The Capitalist Manifesto and The New Capitalists together comprise the first public statement of Louis Kelso’s seminal contribution to political economics — a thesis Mortimer J. Adler, the co-author, declared “the first clear and systematic statement of the idea of capitalism that has ever been presented to the world.”
Despite its Cold War title, The Capitalist Manifesto of 1958 is neither a defense of traditional capitalism nor a polemical call to revolution in the style of The Communist Manifesto of 1848. It is a theoretical blueprint of the physical and institutional structure of the western private property, free market system identified by Adam Smith and the classical economists, repudiated by Karl Marx and the socialists, and pragmatically compromised by J. Maynard Keynes. It presents specific proposals for correcting and perfecting the present system in the line of, and in the light of, its own logic and principles. It invites men and women of good will to set to work on the task of building an economically just and generally affluent society on the foundation of a Capitalism redeemed of its historical flaws.
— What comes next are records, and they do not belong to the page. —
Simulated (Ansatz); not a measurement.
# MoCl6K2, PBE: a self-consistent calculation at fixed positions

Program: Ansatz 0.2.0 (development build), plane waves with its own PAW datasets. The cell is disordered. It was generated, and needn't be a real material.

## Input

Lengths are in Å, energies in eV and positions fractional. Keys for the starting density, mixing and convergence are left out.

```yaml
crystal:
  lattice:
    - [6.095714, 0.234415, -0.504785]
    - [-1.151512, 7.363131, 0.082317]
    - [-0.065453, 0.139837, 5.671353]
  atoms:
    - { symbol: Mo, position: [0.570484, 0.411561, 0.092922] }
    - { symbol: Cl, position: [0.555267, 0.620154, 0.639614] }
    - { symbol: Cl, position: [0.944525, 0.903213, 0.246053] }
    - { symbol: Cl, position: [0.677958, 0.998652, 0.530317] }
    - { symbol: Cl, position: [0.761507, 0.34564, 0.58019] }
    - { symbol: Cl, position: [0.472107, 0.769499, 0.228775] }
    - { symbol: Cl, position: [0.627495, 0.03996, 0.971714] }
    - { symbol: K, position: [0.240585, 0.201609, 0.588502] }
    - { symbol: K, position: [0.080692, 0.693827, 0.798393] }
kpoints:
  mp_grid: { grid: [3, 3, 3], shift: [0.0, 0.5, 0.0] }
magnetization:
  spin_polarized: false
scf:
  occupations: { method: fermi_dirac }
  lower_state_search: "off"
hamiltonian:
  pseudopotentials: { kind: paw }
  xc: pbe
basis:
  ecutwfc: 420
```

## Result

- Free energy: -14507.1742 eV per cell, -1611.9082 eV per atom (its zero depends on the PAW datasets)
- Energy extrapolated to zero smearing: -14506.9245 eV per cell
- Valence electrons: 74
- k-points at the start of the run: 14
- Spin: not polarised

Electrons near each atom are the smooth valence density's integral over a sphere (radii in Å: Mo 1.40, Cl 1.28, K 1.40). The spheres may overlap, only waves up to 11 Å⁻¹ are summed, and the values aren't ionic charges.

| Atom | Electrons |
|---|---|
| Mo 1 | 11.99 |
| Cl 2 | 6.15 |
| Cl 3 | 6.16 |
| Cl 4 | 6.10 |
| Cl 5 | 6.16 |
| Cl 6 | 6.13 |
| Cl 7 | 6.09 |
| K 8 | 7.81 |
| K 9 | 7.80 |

Louis Kelso’s vision of Capitalism was, in Dr. Adler’s description, “the economically free and classless society which supports political democracy and which, above all, helps political democracy to preserve the institutions of a free society.” To Dr. Adler’s mind, this conception was “the most revolutionary idea of the century.”
Ten years after his death Louis Kelso is beginning to be recognized as the originator of a genuinely new paradigm in political economics. Although introduced more than forty years ago, its concepts are still virgin terrain because, despite their osmotic influence in the United States, western and eastern Europe, Russia and now China, relatively few people are familiar with them.
Make no mistake, Louis Kelso’s ideas are just as controversial today as when he and Dr. Adler introduced them in 1958. The Austrian economist Schumpeter famously defined Capitalism as “creative destruction.” That is also the effect of a new paradigm on its parent discipline. Louis Kelso’s new paradigm targets, first of all, the conventional premises of economics. But since those premises are also embedded in western political, economic and business institutions, particularly the institutions of finance, Louis Kelso’s binary view exposes the fallacies at their heart as well.
In showing the obsolete ideas at the root of key institutions — the institutions that concentrate wealth and frustrate the operating logic of the free market — Louis Kelso changes the terms of the age-old debate between Conservatives and Liberals and Capital and Labor. And in doing that, he moves to new and higher ground the ideological issues that have made western society a battleground ever since the Industrial Revolution. To understand Louis Kelso’s binary paradigm is to look at the economic and political world with new eyes, from an exhilarating new perspective. The social implications of this new view are revolutionary in the best sense of that word.
Louis Kelso was fascinated by technology. He began his investigation of the Great Depression with painstaking research on the effects of technological change on occupations, industries and the macro-economy. While still in law school, he published a monograph on how the computer, hardly invented then, would revolutionize the practice of law. He eagerly looked forward to the day when the computer would make instantaneous world-wide communication possible. Unfortunately he died a few years before the Internet could make this a reality for him.
Now as we enter the new century and the new millennium, Louis Kelso’s binary economic paradigm is even more important than when first introduced. The demise of the Soviet Union has left the western market economy free to dominate the world on its own terms. Understanding market forces and learning how to exploit them to build stable industrial democracies that are also Good Societies for everyone who lives in them is our most urgent task. Louis Kelso has given us the tools — both conceptual and practical — to accomplish this task. He has also inspired us with his generous vision of the Good Society that advanced technology still promises despite centuries of misunderstanding and misuse.
In gratitude for the life and work of Louis Kelso, and also in honor of his co-author, the late Mortimer J. Adler, whose encouragement and collaboration made these books possible, the Kelso Institute takes great pleasure in electronically publishing both The Capitalist Manifesto and The New Capitalists. In so doing, we fulfill Louis Kelso’s dearest wish in life — that his ideas be made accessible to those who will use them to build institutions that advance civilization and support individuals in realizing their highest potential.